On 13/04/18 16:03, David Miller wrote:
> Whilst you may not be able to program the filter into the hardware
> synchronously, you should be able to allocate the ID and get all of
> the software state setup.
That's what we were doing before commit 3af0f34290f6 ("sfc: replace
asynchronous filter operations"), and (as mentioned in that commit)
that leads to (or at least the scheme we used had) race conditions
which I could not see a way to fix. If the hardware resets (and
thus forgets all its filters) after we've done the software state
setup but before we reach the point of finalising the software state
after the hardware operation, we don't know what operations we need
to do to re-apply the software state to the hardware, because we
don't know whether the reset happened before or after the hardware
Actually, it's not the insertion itself that this can happen to - if
the reset happens first then the insert will fail because other
hardware state we reference isn't set up yet. However, inserting
one filter can necessitate removing some others (lower-priority
multicast filters for the same flow); the code before 3af0f34290f6
was actually capable of getting so confused that it could double-
free a pointer.
This all gets sufficiently complicated that even if I can find a
locking scheme that in theory gets it right, there's pretty much a
100% chance that the actual implementation will contain bugs,
probably very subtle ones that can't reliably be reproduced etc.
All my instincts say to get away from that if at all possible.

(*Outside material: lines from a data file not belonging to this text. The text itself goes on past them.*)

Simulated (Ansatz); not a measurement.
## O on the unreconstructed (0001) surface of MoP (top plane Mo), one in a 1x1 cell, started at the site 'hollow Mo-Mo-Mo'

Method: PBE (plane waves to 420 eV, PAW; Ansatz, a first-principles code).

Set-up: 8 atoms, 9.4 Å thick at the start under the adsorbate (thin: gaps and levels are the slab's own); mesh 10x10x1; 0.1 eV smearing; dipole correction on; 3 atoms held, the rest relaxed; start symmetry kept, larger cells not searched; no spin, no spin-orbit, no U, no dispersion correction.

> People really aren't going to be happy if their performance goes into
> the tank because their filter update rate, for whatever reason, hits
> this magic backlog limit.
Well, the alternative, even if the software state setup part _could_
be made synchronous, is to allow a potentially unbounded queue for
the hardware update part (I think there are even still cases in
which the exponential growth pathology is possible), causing the
filter insertions to be delayed an arbitrarily long time. Either
the flow is still going by that time (in which case the backlog
limit approach will get a new ndo_rx_flow_steer request and insert
the filter too) or it isn't, in which case getting round to it
eventually is no better than dropping it immediately. In fact it's
worse because now you waste time inserting a useless filter which
delays new requests even more.
Besides, I'm fairly confident that the only cases in which you'll
even come close to hitting the limit are ones where ARFS wouldn't
do you much good anyway, such as:
* Misconfigured interrupt affinities where ARFS is entirely pointless
* Many short-lived flows (which greatly diminish the utility of ARFS)
So for multiple reasons, hitting the limit won't actually make
performance worse, although it will often be a sign that performance
will be bad for other reasons.